For
well over an hundred years, the church has been suffering in her battle with
modernism and more lately her stupider, but more honest, daughter,
postmodernism. Throughout this whole period, the church has also suffered from
ecclesial schizophrenia, a damnable “double-mindedness,” says St. James.
On the
one hand, certain churchmen have sought to reestablish the church as
institution. Many, in frustrated zeal, have left the fold of the faithful and
wander down the road to Rome, seeking that organizational structure and order,
that static institutionalism. Give these sorts a creed, a pew, and a dry liturgy
and they are happy; just see to it that folks don’t get carried away with
enthusiasm and begin looking for that “New Light,” seeking regeneration and a
heart of flesh that pulsates for Christ!
On the
other hand, the last century has given the church a new spiritual vitality, one
that was borne out of the ecstatic spontaneity of the revivalism of the
so-called second Great Awakening. For the most part, the charismatics and Pentecostals
have claimed the corner on this renewal and vivacious life stream. In fact, few
denominations have been left unmarked by this burgeoning and exciting impulse,
however authentic its various quarters may or may not be.
These enthusiasts
or spiritualistic type, for lack of better, see the church as institution as
the cloister that has historically killed the virgin church! The “Letter kills,
whilst the Spirit gives life!” And here, by letter, they mean anything that
might circumscribe their existential spiritual adventures. “I have a
relationship, not religion!” they shout (not having the sense to see that this
is itself a fundamental creed of what is simply a different, heterodox religious sect of true religion!).
This
problem has persisted and produced chaos for over an hundred years; it creates “a
house divided,” which cannot stem the unified tide of humanist, whether modern
or postmodern. Additionally, for over an hundred years, God’s modern
mouthpiece, the revolutionary Anti-Revolutionist founder, Dutch Reformed
statesman, theologian, and churchman, Abraham Kuyper has said, Let there be a
curse on both these houses...or rather, both houses are homes to a curse.

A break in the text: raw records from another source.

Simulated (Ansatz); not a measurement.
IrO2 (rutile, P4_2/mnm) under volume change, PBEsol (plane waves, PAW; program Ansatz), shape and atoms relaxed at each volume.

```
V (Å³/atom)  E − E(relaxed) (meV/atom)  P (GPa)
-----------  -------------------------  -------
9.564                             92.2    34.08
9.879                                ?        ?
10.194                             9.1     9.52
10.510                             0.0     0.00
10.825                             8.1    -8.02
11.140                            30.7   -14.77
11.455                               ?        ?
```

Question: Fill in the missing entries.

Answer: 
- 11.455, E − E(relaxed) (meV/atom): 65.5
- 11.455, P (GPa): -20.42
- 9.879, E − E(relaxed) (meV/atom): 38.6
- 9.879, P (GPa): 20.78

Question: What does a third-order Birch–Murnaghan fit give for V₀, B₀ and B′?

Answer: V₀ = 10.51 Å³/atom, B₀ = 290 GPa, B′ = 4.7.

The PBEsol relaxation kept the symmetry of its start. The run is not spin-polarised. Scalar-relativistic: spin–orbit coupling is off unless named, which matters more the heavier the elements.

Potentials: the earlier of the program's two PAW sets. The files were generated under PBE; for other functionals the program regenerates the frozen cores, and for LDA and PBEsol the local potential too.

Kuyper mends this false ecclesial dichotomy, and articulates the biblically
perspective, wherein the “twain become one,” a reciprocal, mutual unity of
organism and institution. Hear him below, and then treat yourself to the full
sermon by following the link.
“That
organism [God’s eternal love in election] is the heart of the church. From that
heart her lifeblood flows, and where that pulse of her life ceases, the
institution alone never constitutes the church. If you send missionaries out to
remote places, if they do not bring with them this vital seed, you church is
never born in yonder places. A church cannot be manufactured; a polity, no
matter how tidy, and a confession, no matter how spotless, are powerless to
form a church if the living organism is absent. Let those who intentionally
deny that unique life of the church just try to imitate the church of Christ in
their own locale, and people will see once again what has been seen so often
already: With the erosion of the soil their building collapses...
“The
church cannot lack the institution, for the very reason that all life among
human beings needs analysis and arrangement. This is how it is with the soul,
this is how it is with the body, which lives organically but even so, it
languishes if no regulating consciousness guides it and no structuring hand
provides for it. This is how it goes with justice, which does indeed grow among
humanity but even so, it must be classified, described, and maintained, and
exists among no nation apart from a judicial institution. It is the same with
God’s revelation that became organic and still could not dispense with the
institution of Israel or the form of document and writing. Indeed, it is this
way above with Christ himself, whose life does not simply flow about aimlessly
but is manifest in human particularity through the incarnation...
“From the organism the institution is
born, but also through the
institution the organism if fed.”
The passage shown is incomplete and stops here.